Smart Commander: A Hierarchical Reinforcement Learning Framework for Fleet-Level PHM Decision Optimization
This addresses the challenge of fleet-level decision-making in military aviation PHM, offering a novel HRL framework that is incremental in improving upon existing DRL methods for this specific domain.
The paper tackles the problem of optimizing sequential maintenance and logistics decisions in military aviation Prognostics and Health Management (PHM) for large-scale fleet operations, proposing Smart Commander, a Hierarchical Reinforcement Learning (HRL) framework that significantly outperforms conventional monolithic Deep Reinforcement Learning (DRL) and rule-based baselines, achieving a substantial reduction in training time with superior scalability and robustness.

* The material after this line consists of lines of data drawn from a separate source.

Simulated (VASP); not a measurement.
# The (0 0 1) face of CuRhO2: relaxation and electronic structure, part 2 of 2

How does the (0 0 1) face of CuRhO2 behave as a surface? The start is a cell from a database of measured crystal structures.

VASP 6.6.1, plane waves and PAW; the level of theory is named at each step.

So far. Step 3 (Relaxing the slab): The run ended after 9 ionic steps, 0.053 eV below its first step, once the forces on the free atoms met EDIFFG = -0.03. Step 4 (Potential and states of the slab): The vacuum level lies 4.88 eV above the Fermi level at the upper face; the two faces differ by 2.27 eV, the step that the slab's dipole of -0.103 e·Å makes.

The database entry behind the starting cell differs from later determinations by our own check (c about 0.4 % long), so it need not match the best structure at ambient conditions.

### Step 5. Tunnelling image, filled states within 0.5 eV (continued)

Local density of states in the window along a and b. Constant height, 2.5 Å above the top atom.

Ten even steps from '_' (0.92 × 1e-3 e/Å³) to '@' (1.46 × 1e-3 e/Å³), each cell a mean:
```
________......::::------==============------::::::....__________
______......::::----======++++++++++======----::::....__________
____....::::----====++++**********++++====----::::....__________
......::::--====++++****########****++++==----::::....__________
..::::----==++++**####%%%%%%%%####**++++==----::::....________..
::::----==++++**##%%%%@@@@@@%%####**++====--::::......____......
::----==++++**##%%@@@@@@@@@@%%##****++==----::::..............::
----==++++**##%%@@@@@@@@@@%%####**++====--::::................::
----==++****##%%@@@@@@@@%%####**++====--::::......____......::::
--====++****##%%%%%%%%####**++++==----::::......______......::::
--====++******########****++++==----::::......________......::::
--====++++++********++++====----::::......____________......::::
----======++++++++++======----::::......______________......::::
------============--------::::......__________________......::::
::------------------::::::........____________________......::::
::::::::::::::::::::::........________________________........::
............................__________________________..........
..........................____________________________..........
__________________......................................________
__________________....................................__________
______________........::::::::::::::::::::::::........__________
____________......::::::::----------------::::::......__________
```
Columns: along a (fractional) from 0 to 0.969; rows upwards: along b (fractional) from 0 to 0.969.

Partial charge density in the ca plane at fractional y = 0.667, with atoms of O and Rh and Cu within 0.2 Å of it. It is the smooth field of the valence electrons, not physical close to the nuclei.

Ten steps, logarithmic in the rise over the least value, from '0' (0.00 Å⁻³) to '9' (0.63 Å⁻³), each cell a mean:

Decision-making in military aviation Prognostics and Health Management (PHM) faces significant challenges due to the "curse of dimensionality" in large-scale fleet operations, combined with sparse feedback and stochastic mission profiles. To address these issues, this paper proposes Smart Commander, a novel Hierarchical Reinforcement Learning (HRL) framework designed to optimize sequential maintenance and logistics decisions. The framework decomposes the complex control problem into a two-tier hierarchy: a strategic General Commander manages fleet-level availability and cost objectives, while tactical Operation Commanders execute specific actions for sortie generation, maintenance scheduling, and resource allocation. The proposed approach is validated within a custom-built, high-fidelity discrete-event simulation environment that captures the dynamics of aircraft configuration and support logistics.By integrating layered reward shaping with planning-enhanced neural networks, the method effectively addresses the difficulty of sparse and delayed rewards. Empirical evaluations demonstrate that Smart Commander significantly outperforms conventional monolithic Deep Reinforcement Learning (DRL) and rule-based baselines. Notably, it achieves a substantial reduction in training time while demonstrating superior scalability and robustness in failure-prone environments. These results highlight the potential of HRL as a reliable paradigm for next-generation intelligent fleet management.